Yes, that is true. So, if lever 1 opened both doors B, *and* A, that would be a more interesting challenge. I'll have to play with it to see what kind of nastiness I can create if I do that.

I know one thing, my players are gonna hate this when I spring it on them! ;)
 

Iron Sheep said:
I hate these sorts of weird number fact problems, and I'm a mathematician! That probably explains why I'm not a number theorist, though. Analysing what the problem says:

Corran
Corran, I do hope you're right, because your reasoning (minus the computer work) were as far as I was able to take the problem over the weekend. I'm not a programmer, so I couldn't figure out how to throw a CPU at the problem; short of figuring out every number P, I was going to have to throw up my hands.

I'll make one minor adjustment to the way you stated property P: a number with property P is neither the sum of two primes NOR the sum of a prime and its square. Twelve, for example, is the sum of three and nine, and is thereby disqualified; if A had been given twelve, then B could have been given 27, and 27 may only be factored into 3 and 9. Even though nine isn't a prime number, there's no other two integers greater than 1 that can be multiplied to equal 27.

This is a very minor adjustment, for two reasons. First, there's only four numbers that are thereby disallowed: 6 (2 and 4), 12 (3 and 9), 30 (5 and 25), and 56 (7 and 49). Second, all these pairs can be disqualified by other means: 6 is disqualified by 3 and 3 (assuming X and Y can be the same number), 12 by 5 and 7, 30 by 13 and 17, and 56 by 43 and 13.

Still, it's an interesting quirk to the problem.

Daniel
 

Wippit Guud said:
Here's one, and it isn't a math question!
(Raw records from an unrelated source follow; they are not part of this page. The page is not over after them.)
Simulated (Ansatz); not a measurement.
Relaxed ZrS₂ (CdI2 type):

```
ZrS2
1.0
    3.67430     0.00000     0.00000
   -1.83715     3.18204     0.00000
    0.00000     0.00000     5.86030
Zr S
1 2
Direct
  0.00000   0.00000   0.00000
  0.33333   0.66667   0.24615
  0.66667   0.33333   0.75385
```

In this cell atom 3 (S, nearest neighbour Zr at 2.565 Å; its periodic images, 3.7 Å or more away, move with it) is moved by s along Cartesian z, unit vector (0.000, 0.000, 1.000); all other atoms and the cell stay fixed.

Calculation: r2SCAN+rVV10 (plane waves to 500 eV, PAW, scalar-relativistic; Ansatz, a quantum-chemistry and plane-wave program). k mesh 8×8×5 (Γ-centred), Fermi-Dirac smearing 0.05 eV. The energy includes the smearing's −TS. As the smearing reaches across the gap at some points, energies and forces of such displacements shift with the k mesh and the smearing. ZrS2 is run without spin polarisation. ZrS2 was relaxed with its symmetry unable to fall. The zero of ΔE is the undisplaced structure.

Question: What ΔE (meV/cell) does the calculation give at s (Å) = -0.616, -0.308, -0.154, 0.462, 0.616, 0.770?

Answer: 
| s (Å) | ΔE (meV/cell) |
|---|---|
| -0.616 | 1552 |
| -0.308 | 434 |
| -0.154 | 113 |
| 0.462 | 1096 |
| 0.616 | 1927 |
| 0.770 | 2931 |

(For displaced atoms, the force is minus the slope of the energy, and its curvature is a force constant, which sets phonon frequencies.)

A man lies in a bed, murdered. On the nightstand next to him is a pair of scissors. The scissors are the murder weapon. But there is no cuts on the body, and no blood. How did he die?
This problem as stated has too many elegant answers. Add in the clause about being wet, and there's at least two answers, one more elegant than the other. The elegant one has been stated; the less elegant one would be more elegant except for the phrase "on the nightstand":

The man was sleeping in a life raft; his companion in the raft, driven insane by weeks at sea, punctured the raft with the scissors. The bed he lies in is the ocean bed. As for the nightstand, well, you gotta carry something with you when you abandon ship!

Daniel
 

Right...

I'll jump in with an old riddle (but still quite good) or two, then a comment on the levers question from Merak


Riddle#1: Picture a bedroom with two beds, two dressers, two of everything, even two young girls fish bowls. Speaking of young girls, Sally and Jane lay dead on the beds. Both died of drowning, yet there are no marks of struggle, and the beds are quite dry. How did they die??

Riddle#2: John was found hanging 5 feet off the floor from a rope tied around the rafters of a 20 foot high ceiling in a concrete floored warehouse. There's a large spreading pool of water below him. He's quite dead, and there's quite literally nothing else in the warehouse. How did he die?

Like I said - oldies, but goodies :) Oh yeah - one more:

Riddle #3: Eddie and Aaron are dead in a cabin in the woods. It's over 500 miles to the nearest living being, and no on else was here when they died. If they didn't kill each other and didn't die from natural causes, nor other animals, what killed them?


As for the levers question:

It doesn't matter how you arrange the rooms, really. All you have to do is identify 9 levers with 3 states each. 1-A, 1-B, 1-C; 2-A, 2-B, 2-C; etc.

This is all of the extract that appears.